John Warrington Wood, 'Sir Austen Henry Layard', 1881
Full title | Sir Austen Henry Layard |
---|---|
Artist | John Warrington Wood |
Artist dates | 1839 - 1886 |
Date made | 1881 |
Medium and support | marble, carved |
Dimensions | 64 × 37 × 25.5 cm |
Inscription summary | Signed; Dated and inscribed |
Acquisition credit | Presented by Vice-Admiral Arthur John Layard Murray, 1943 |
Inventory number | NG5449 |
Location | Not on display |
Collection | Main Collection |
Austen Henry Layard (1817–1894) commissioned this marble bust of himself from the sculptor John Warrington Wood in Rome in 1881. It was remodelled from a bust sculpted by Wood in London in 1869, which was exhibited the following year at the Royal Academy. Layard was not pleased with the original bust so had this version made 12 years later. It is chiselled ‘AUSTEN HENRY LAYARD’ across the front.

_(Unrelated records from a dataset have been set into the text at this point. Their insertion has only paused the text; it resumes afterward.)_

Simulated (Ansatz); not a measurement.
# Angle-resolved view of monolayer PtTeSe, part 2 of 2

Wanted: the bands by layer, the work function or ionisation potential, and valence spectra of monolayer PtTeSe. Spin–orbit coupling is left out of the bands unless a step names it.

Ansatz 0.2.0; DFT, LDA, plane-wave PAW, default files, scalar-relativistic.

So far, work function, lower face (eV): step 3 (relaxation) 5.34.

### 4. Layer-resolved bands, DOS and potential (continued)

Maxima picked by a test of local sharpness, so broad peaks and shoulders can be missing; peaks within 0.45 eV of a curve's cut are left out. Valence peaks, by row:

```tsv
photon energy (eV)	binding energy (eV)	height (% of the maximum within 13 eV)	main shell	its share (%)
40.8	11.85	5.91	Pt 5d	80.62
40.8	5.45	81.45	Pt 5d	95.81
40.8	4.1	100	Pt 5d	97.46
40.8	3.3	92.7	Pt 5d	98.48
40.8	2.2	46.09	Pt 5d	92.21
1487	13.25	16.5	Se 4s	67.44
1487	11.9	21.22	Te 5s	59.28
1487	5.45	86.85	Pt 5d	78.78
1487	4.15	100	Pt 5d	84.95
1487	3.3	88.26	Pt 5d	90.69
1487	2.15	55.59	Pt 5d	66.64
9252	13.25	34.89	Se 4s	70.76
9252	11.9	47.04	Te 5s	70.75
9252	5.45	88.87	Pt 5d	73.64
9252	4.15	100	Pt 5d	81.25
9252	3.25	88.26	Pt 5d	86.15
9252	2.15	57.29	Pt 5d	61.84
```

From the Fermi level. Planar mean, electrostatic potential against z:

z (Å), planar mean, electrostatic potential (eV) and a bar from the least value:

Layard’s archaeological excavations in Assyria made his name while he was still only in his early thirties. Most of his massive finds from Nimrud and Nineveh now form the greater part of the British Museum’s collection of Assyrian antiquities.
He entered Parliament and held Cabinet office; served as ambassador in Madrid and Constantinople; became a Trustee of the National Gallery; and built up a large collection of paintings, mainly of works by Italian artists, most of which he bequeathed to the National Gallery.
Austen Henry Layard commissioned this marble bust of himself from the sculptor John Warrington Wood in 1881. It was remodelled from a bust sculpted by Wood in London in 1869, which was exhibited the following year at the Royal Academy . Layard was evidently not pleased with the 1869 bust and had this version made 12 years later. It is chiselled ‘AUSTEN HENRY LAYARD’ across the front and ‘J. Warrington Wood / Sculpt Roma 1881’ across the lower right edge. Wood was in Rome at the time sculpting a bust of Enid Guest, Layard’s wife.
Layard was a very colourful character. Born on 5 March 1817 in a hotel on the Left Bank in Paris, the son of Henry Layard, an amateur of the arts, and Marianne Austen, a banker’s daughter, he was largely brought up in Florence and spoke fluent Italian. His first contact with art is said to have been hurling a shoe at Filippino Lippi’s The Virgin and Child with Saints Jerome and Dominic, having aimed it at his brother.
He was sent to school in England and qualified as an attorney but found the work so boring that he decided to ride across the Ottoman Empire and Persia to Ceylon, where he had relatives. In Constantinople Layard heard rumours of ‘palaces underground’ at Nimrud and determined to dig there. On the first day of his excavation he discovered the palace of Ashurnasirpal II, who reigned in Assyria from 883 to 859 BC. Most of his massive finds from Nimrud and Nineveh made during the years 1845–51 now form the greater part of the British Museum’s collection of Assyrian antiquities.
Layard’s excavations in Assyria made his name while he was still only in his early thirties. His best-selling first book Nineveh and its Remains (1849) made him famous overnight and was followed by Nineveh and Babylon (1853). He entered Parliament and held Cabinet office; served as ambassador in Madrid and Constantinople; became a Trustee of the National Gallery; and built up a large collection of paintings, most of which he bequeathed to the National Gallery.
Layard began collecting paintings in 1855, purchasing three fragments from a fresco by Spinello Aretino. He frequently returned to Italy and eventually retired to Venice. His collection was mainly of works by Italian artists, particularly those of the early Renaissance, known at the time as ‘primitives’. Among his pictures were Bramantino’s Adoration of the Kings and Tura’s Allegory.
Layard was impetuous and far from diplomatic by nature. He was a friend of both Sir Charles Eastlake, the first Director of the National Gallery, and Lady Eastlake. His name was put forward after Eastlake’s death in 1865 as a possible Director, but the much less flamboyant William Boxall was appointed to the position and Layard was instead made a Trustee of the National Gallery. He was knighted in 1878 and served the Gallery for nearly 30 years until his death in 1894.